In case you’re wondering, there’s no particular reason I’m attaching a photo of my wife and a chicken, other than I don’t have an image that illuminates the issue of self-publishing, and I enjoy bragging about my cooking. My blog, my rules.
In my last post, I talked about the valid reason why an author would want to self-publish. In this post, I want to address, briefly, the bullshit reasons to self-publish. None of them are untrue, mind you; they’re just bullshit.
1. “You get to keep a bigger piece of the sales when you self-publish.”
This is true. The pay rate of a publishing house is a bit complicated, but you can expect to receive 10 to 15% percent of hardcover book sales, depending upon how well it sells (less for paperback, and I don’t know what it is for e-readers). From your cut, your agent will receive 15%. Conversely, you get to keep around 70% of book sales if you self-publish through Amazon. The problem is, publishing houses deal with tens and hundreds of thousands of book sales (and, yes, occasionally millions), whereas five thousand sales of a self-published book is considered a pretty good haul. So, the math doesn’t work.
2. “Blah-blah-blah did it, and now they’re famous!”
The “blah-blah-blah” is almost certainly E.L. James (Fifty Shades of Grey), Andy Weir (The Martian), or Hugh Howey (Wool). I’ve had this conversation at least half a dozen times:
Fellow drinker: “Why don’t you self-publish?”
Me: “It’s not for me.”
Fellow drinker: “Really? Well, it worked for—”
Fellow drinker: “Why?”
Me: “Because you’re about to say either E.L. James, Andy Weir, or Hugh Howey.
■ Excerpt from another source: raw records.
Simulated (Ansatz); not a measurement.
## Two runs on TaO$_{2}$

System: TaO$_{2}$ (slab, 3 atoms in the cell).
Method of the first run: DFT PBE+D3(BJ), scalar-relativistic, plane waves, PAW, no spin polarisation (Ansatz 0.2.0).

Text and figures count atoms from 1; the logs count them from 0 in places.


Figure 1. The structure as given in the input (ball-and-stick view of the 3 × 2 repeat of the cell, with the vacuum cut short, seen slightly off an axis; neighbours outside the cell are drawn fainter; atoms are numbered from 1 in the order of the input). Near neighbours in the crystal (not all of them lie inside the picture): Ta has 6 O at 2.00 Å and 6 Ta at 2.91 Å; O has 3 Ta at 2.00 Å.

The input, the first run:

Fellow drinker: (stunned silence)
And again, it’s true. All three of these authors did some variant of self-publishing, and now they’re making bathtubs of money. But this is what’s known as the “Outlier Fallacy.” I don’t want to go into it too much, but suffice to say, for every E.L. James, there are thousands and thousands and thousands of self-published writers on Amazon who end up selling only a few hundred copies. “To get rich” is simply not a sane reason to go into writing, let alone self-publishing.
3. “You get your name out there.”
Okay, this one is tricky, because “getting your name out there” is critical for an author. So, the question is: Is self-publishing a good way to do that?
Self-publishing doesn’t bear the same stigma that it did just a few decades ago, when it was called “vanity publishing,” and I credit Youtube. Today, musicians who can’t score a contract with a record label can still get their music heard by uploading a video. And there’s a logic: many musicians have been discovered on Youtube by record companies, so maybe an author can be discovered on Amazon.
Do agents troll Amazon, looking for clients? Maybe. I know that publishing houses are loath to publish a book that’s already been downloaded a lot on Amazon (it does happen, but it’s rare), but maybe, if an agent likes your book, they might ask you what else you’re writing, and you can win a contract that way. Seems like a longshot, but what isn’t?
I guess I think of it as bullshit because there are, in my opinion, better ways to “get your name out there.” Take my web series, Martinis with Nick, which is, ultimately, about me, whereas self-publishing is about the book, i.e., the product, i.e., what you’re trying to sell. Martinis with Nick is an advertisement; a self-published book is the thing, itself. To me, that’s not the same as “getting your name out there.”
And, what happens when your book only sells 300 copies? You might chalk it up to a learning experience, but nothing goes away on the Internet. What happens when an agent has some interest in your next book, and she googles you? Will your status as a failed self-publisher affect her decision to take you on? Maybe not, but it sure as hell won’t help.
I think the question every novelist should ask herself is, “Do I want to be a publisher?” because that’s what we’re really talking about. For me, the answer is no. I’m sure I can do it with some modicum of competence, but there are real, honest-to-God, full-time publishers out there who can run circles around me, if one of them ever took a chance on my book. I don’t know if that will ever happen. I like to think it will. But one thing I know for sure is, my chances are better if I spend my day writing the best book I can, rather than pleading with a blogger for a review.